Figure 8-25 shows the TPS65263-Q1 on a 2-layer PCB.

Layout is a critical portion of good power-supply design. See Figure 8-25 for a PCB layout example. The top contains the main power traces for PVIN, VOUT, and LX. The top layer also has connections for the remaining pins of the TPS65263-Q1 and a large top-side area filled with ground. The top-layer ground area must be connected to the bottom layer ground using vias at the input bypass capacitor, the output filter capacitor, and directly under the TPS65263-Q1 device to provide a thermal path from the exposed thermal pad land to ground. The bottom layer acts as ground plane connecting analog ground and power ground.

For operation at full rated load, the top-side ground area together with the bottom-side ground plane must provide adequate heat dissipating area. Several signals paths conduct fast changing currents or voltages that can interact with stray inductance or parasitic capacitance to generate noise or degrade the power supplies' performance. To help eliminate these problems, bypass the PVIN pin to ground with a low-ESR ceramic bypass capacitor with X5R or X7R dielectric. Take care to minimize the loop area formed by the bypass capacitor connections, the PVIN pins, and the ground connections. The VIN pin must also be bypassed to ground using a low-ESR ceramic capacitor with X5R or X7R dielectric.
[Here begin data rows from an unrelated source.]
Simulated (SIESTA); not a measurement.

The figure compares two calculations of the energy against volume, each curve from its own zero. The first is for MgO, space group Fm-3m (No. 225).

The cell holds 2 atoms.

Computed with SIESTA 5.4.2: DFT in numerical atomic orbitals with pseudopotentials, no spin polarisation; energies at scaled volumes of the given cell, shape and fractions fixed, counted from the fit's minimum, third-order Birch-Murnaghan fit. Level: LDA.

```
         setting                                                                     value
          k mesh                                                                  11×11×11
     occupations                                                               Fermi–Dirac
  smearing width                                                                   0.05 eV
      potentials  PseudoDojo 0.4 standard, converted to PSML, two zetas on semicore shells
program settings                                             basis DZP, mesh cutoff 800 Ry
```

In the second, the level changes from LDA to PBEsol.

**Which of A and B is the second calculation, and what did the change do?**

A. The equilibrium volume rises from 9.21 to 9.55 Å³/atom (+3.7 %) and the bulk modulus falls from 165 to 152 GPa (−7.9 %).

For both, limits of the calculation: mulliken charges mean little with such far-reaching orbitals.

Because the LX connection is the switching node, the output inductor must be located close to the LX pins, and the area of the PCB conductor minimized to prevent excessive capacitive coupling. The output filter capacitor ground must use the same power ground trace as the PVIN input bypass capacitor. Try to minimize this conductor length while maintaining adequate width. The small signal components must be grounded to the analog ground path.

The FB and COMP pins are sensitive to noise so the resistors and capacitors must be located as close as possible to the IC and routed with minimal lengths of trace. The additional external components can be placed approximately as shown.